Added on: Wednesday, 02 March, 2022 | Updated on: Monday, 21 October, 2024
I have been looking into getting into shell scripting for a long time, mostly because it’s a very simple but powerful way to automate boring and tedious tasks.
One such task that I think is pretty important is archiving websites for future use. The Internet is not a static place, but rather surprisingly volatile, prone to websites suddenly (and sometimes permanently) going offline, or paywalls being constructed to make reading even one random article an exercise in frustration. As an example, I tried to find resources on how to get started with kernel development, and was able to find an interview Greg Kroah-Hartman gave on tuxradar.com, a website that seems to now return a 404 error on even it’s homepage, let alone the link I found.
Well, that’s no good. And it doesn’t even have proper HTTPS!
To get around this issue, I used the Internet Archive to view an archive that it had stored from 2014.
Now, that’s better. Thanks Internet Archive!
The Internet Archive is an amazing project set up to build not only just a collection of webpages from years past and years to come, but also:
Books in public domain, and some books not in the public domain can be borrowed as if from a library all around the world, free of charge
Music in the public domain
Video (includes everything from silent movies to trailers of today’s blockbusters to maybe even some classics)

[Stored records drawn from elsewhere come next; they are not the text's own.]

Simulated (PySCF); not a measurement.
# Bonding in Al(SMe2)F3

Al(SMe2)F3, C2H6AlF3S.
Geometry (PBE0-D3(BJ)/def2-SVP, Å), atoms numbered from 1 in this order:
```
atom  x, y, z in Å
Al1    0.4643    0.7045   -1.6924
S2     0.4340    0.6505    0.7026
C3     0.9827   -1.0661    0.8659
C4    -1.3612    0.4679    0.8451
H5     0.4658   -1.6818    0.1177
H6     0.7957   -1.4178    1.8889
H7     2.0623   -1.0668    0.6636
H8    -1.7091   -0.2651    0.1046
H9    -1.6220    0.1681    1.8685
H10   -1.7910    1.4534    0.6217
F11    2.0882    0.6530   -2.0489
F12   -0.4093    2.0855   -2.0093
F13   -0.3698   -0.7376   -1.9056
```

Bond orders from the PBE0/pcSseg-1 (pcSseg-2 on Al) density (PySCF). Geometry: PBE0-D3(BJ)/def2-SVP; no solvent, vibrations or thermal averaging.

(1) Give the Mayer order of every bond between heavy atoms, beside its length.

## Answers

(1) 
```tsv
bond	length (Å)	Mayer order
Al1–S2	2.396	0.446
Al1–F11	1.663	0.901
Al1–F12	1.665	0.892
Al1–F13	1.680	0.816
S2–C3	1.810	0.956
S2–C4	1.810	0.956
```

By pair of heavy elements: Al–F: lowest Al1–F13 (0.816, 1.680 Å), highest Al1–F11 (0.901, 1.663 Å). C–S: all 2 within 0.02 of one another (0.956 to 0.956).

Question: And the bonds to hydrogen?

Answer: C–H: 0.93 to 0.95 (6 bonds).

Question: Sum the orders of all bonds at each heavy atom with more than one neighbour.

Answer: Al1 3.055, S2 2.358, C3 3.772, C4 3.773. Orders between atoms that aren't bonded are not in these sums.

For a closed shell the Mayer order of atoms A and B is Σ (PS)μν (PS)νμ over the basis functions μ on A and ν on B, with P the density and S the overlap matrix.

Video games from old consoles and PC platforms, with the permission of the rights holder, which can even be played in the browser itself or optionally be downloaded from the Internet Archive, depending on how the rights holders have configured their uploads I believe.
Even YouTube videos play using Internet Archive! I was actually really surprised by this since YouTube doesn’t just have a <video>
tag in their source code with a URL to the video, but hey, I’m not complaining! This is truly the cherry on top. In case YouTube ever goes away or someone on the platform deletes a controversial video, the proof still stays somewhere, preserved for posterity.
The Internet Archive also provides a helpful way to archive any webpages you come across as well, and this is the subject of this post.
While as of the writing of this article, my website is a bit sparse when it comes to external links, I expect this to change as time goes on. Also, I have a lot of links saved in plain text files for future reference. These are primarily resources I access from time to time, or rather information about topics I’d like to know more about. I don’t really want to be in a situation where I need to access these resources only to be greeted with a 404 error.
I was looking into ways to automate saving URLs to archive.org. The preferred tool to do so is ia, which is a Python tool for interacting with the Internet Archive through the command line.
However, this tool is a bit overkill for my purposes. I really only want one feature out of all the ones that ia
offers.
Luckily, there’s a much easier, and barebones way to archive a given URL; by prefixing https://web.archive.org/save to the beginning of the URL, you can tell Internet Archive to save the URL. If, for example, you tell the service to make excessive archives, it will automatically deny the request.
So, at this point, what I really wanted was to get a bit more familiar with shell scripting and use standard utilities to make a script that would read the raw HTML, extract the URLs and then use curl
to send a request to the Internet Archive to archive them.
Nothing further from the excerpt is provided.